Document AI, FLATTEN, and Dynamic Tables in Snowflake

Read Time:4 Minute, 41 Second

Document AI: Modern finance and operations teams are working in PDF invoices and logistics documents. These files contain rich information – header details, nested line items, shipment summaries – but they are locked in unstructured formats.

In this post, we’ll walk through an example that combines:

Snowflake Document AI to extract structured JSON from PDF invoices
A lateral FLATTEN + array indexing pattern to handle nested line items cleanly
Dynamic Tables to materialize header- and line-level facts continuously

It’s designed to handle variable numbers of line items and incremental ingestion of new PDFs.

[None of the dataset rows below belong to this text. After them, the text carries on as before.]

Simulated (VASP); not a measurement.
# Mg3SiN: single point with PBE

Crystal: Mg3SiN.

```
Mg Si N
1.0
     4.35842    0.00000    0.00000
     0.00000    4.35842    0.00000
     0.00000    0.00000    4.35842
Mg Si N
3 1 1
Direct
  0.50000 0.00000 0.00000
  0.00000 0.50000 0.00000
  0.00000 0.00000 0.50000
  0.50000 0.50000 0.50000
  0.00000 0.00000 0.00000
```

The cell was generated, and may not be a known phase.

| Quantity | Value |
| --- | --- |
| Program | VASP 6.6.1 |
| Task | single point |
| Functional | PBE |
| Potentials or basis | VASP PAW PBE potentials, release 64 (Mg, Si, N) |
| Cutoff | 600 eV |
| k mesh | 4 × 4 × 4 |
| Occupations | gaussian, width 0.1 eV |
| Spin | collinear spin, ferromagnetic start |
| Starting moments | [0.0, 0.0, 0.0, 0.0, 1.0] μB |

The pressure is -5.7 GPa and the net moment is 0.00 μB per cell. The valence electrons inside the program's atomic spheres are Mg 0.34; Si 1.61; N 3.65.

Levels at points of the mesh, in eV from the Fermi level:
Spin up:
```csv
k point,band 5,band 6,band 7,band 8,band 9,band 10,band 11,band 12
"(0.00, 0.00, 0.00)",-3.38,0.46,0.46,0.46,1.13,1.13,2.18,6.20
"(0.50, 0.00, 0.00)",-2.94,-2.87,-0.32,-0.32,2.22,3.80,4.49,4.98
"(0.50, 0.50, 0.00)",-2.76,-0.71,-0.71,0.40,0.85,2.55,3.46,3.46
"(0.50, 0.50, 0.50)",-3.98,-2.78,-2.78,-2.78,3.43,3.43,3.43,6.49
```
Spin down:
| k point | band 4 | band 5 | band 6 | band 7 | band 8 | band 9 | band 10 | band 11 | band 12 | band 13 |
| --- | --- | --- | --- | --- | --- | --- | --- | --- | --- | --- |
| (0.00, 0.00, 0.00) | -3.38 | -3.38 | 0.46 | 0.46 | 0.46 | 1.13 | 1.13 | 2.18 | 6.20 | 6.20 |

The Use Case: Logistics Invoice with Nested Line Items

Our scenario is a logistics company (Acme Logistics Ltd) generating invoices for a retail customer. Each invoice is a PDF with:

Header-level fields
- Invoice number: INV-2045
- Invoice date: 16-May-2025
- Vendor name: ACME LOGISTICS LTD
- PO number: PO-4500123
- Currency: INR
Nested line items – one line per service, e.g.
- SRV-ZONEA Line Haul Charges – Zone A
- SRV-WH-MAY Warehouse Storage – May 2025
- SRV-FUEL Fuel Surcharge & Handling
Quantities and prices per line, and invoice-level totals.

Technical:

We use Snowflake Document AI to build a model that extracts invoice metadata and returns a JSON payload like:

Step1 : We have developed the model using Document AI.

Observe the Description:Nested Array, and our goal is convert nested arrays into a clean relational structure.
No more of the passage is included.